For every fraction that we suppose to be the largest less than one, we can always find the arithmetic mean of this fraction and one, which is a rational number, too, and nearer to 1. So there is no such fraction.

Answer 3

Q: "What is the largest element of the set $A = (0, 1) \cap \mathbb{Q}$ in a partially ordered set $(\le, \mathbb{R})$?"

A: "None, since if there's an element $p \in A$, then there always is an element $q = (1+p)/2 \in A$ which satisfies $q \not\le p$ (even thought $A$ has a least upper bound $1$)."

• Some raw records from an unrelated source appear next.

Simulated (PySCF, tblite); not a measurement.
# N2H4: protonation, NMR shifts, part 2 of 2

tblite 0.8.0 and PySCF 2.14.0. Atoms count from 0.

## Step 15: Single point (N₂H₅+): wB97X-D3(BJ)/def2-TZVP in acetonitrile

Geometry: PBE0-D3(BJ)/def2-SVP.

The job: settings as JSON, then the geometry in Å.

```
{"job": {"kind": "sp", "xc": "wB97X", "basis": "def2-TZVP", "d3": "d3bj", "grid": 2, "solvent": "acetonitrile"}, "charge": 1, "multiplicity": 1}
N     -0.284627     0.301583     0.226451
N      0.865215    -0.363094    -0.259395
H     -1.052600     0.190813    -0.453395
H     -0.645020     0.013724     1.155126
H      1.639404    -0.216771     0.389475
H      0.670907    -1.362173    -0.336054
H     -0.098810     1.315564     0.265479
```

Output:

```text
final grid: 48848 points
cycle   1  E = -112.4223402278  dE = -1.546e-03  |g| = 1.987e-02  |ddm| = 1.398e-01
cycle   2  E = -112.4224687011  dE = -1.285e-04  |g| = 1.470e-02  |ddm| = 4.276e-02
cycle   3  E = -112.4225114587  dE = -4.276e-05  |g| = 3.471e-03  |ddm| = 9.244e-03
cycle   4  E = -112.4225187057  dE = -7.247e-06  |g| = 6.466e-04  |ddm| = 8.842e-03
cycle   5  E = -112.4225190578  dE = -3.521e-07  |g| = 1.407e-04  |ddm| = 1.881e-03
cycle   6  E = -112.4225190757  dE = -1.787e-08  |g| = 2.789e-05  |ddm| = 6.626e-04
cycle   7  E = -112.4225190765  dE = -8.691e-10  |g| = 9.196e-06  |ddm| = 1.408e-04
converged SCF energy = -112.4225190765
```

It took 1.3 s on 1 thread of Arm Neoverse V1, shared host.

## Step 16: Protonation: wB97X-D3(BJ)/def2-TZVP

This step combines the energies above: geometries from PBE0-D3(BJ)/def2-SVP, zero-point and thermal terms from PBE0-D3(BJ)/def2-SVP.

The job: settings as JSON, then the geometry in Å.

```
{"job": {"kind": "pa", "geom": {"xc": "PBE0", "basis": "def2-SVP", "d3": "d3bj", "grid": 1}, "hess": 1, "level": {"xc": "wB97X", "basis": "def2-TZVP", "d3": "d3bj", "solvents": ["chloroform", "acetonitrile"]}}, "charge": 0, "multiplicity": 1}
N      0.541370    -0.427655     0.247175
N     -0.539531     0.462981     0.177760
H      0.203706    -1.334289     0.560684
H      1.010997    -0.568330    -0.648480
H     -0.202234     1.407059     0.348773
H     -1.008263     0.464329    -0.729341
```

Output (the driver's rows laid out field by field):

While the "usual" $\le$ does not satisfies the property "every non-empty set in $\mathbb{R}$ have a largest element", there exists an ordering (an ordering is a "rule" which orders elements in $\mathbb{R}$) which satisfies the property; which is the well-ordering theorem - "every set $A$ can be given an ordering which makes every non-empty subset of $A$ have a largest element".

Answer 4

Here's another way to put it. Just consider the fractions $ \dfrac {x}{x+1} $. As $x$ gets larger, this fraction gets asymptotically closer to $1$, but never reaches it. Specifically, $$ \lim_{x \to \infty} \dfrac {x}{x+1} = 1 $$ but $ \dfrac {x}{x+1} \ne 1 $, for any $x$. Also note that, for integral values of the numerator and denominator (simplified), $\dfrac{x}{x+1}$ is the largest fraction less than $1$. Thus, it is impossible to find a definite largest rational number less than $1$.